Windows 10: Is the driver returning to the caller before the data transfer is complete, for a user-defined ioctl?

I have deleted my previous post about this topic and have posted a shorter, clearer
version of that topic.

I'm an application software engineer who writes test software for testing SATA HDD
firmware. We use Windows 10 Enterprise systems with a SATA storage port driver that was developed in-house. The person who wrote the driver still works with me, but we haven't been able to figure out this problem.

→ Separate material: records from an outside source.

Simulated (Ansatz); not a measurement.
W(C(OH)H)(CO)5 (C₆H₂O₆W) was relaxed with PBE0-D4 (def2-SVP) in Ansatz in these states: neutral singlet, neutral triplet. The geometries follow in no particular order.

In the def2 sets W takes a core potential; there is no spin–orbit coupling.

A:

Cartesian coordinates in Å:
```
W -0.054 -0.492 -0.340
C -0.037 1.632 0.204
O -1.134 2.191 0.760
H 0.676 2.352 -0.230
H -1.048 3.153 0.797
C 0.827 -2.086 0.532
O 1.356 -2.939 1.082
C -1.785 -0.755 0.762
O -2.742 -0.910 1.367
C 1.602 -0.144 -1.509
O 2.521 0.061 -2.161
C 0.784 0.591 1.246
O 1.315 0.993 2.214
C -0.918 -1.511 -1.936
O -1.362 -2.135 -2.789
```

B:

In short, the tests I write send commands to a SATA HDD, wait for the response and verify if the response is valid or not. The test I'm having a problem with sends 1000s of commands over the course of 3 hours. One command in particular is sent to the HDD 100s of times during this test. Every time that command is sent to the HDD 4-7MB of data is transferred to the host. All of those commands complete successfully except for the last command, which causes a test failure because some of the data transferred is wrong. Oddly enough, we can only duplicate this issue readily on 1 Windows system in a lab which has close to 100 systems. We cannot determine if there is anything unique to this system. It's just another PC from what we can see.

When the last command fails, I can clearly see all of the correct data being transferred to the host, using a SATA protocol analyzer. There is nothing special about this command as it is issued 100s of times prior to the failure, all of which complete successfully.

This appears to be a race condition caused by one of two events.
1: Windows sent the interrupt to our driver before the data transfer actually completed, even though the ioctl returns a value indicating the expected amount of data was transferred.
2: Copying the data from the kernel buffer to the user space buffer was interrupted. However, given that the correct amount of data was actually copied to the user space buffer, somehow the wrong data was copied to user space.

This driver, and the test framework have been in use long before Windows 10 was even on the drawing board, I feel it is stable.

@Tim_Roberts
I saw your reply about the IOCTL_CODE here

We are using
//45000 is defined in-house for the SATA ioctl
#define IOCTL_SATA_COMMAND CTL_CODE( 45000, 0x930, METHOD_BUFFERED, FILE_ANY_ACCESS )

I would appreciate some help trying to understand why the data isn't being copied to user space correctly. I'm happy to post parts of the driver code as well as the
middle layer which calls the driver.

Thank you

to help, I think we need some more information. Probably the first question is if you are using OVERLAPPED IO from the UM side?

1 Like

@MBond2
I"m happy to provide you with more information.

UM side?
The handle to the HDD for this test does is NOT opened for sending overlapped commands.

i suppose I would look at memory coherency next. The obvious 'tell' for this kind of problem is that is goes away when debugged or works on one machine but not on another

memory coherency next

Would you elaborate what you mean by that?

I would like to emphasize that many of the exact same SATA commands have been issued prior to the one which fails. All of those sata commands were issued using the same function call in the test (user space).

I also left out that there are no multiple threads, nor sub-processes occurring from the test nor the middle layer. The SATA commands are issued synchronously with a timeout value. One command needs to complete before the next one is issued.

I understand that the test is successful many times in a row and then unexpectedly fails. And that you are not using OVERLAPPED IO or multiple threads.

the reason I suggest looking at memory coherency - of the lack thereof is that it fits with your problem. And it is suspicious that this seems to happen only on the last call - implying that issuing a new call may do somthing significant

obviously I am only guessing

1 Like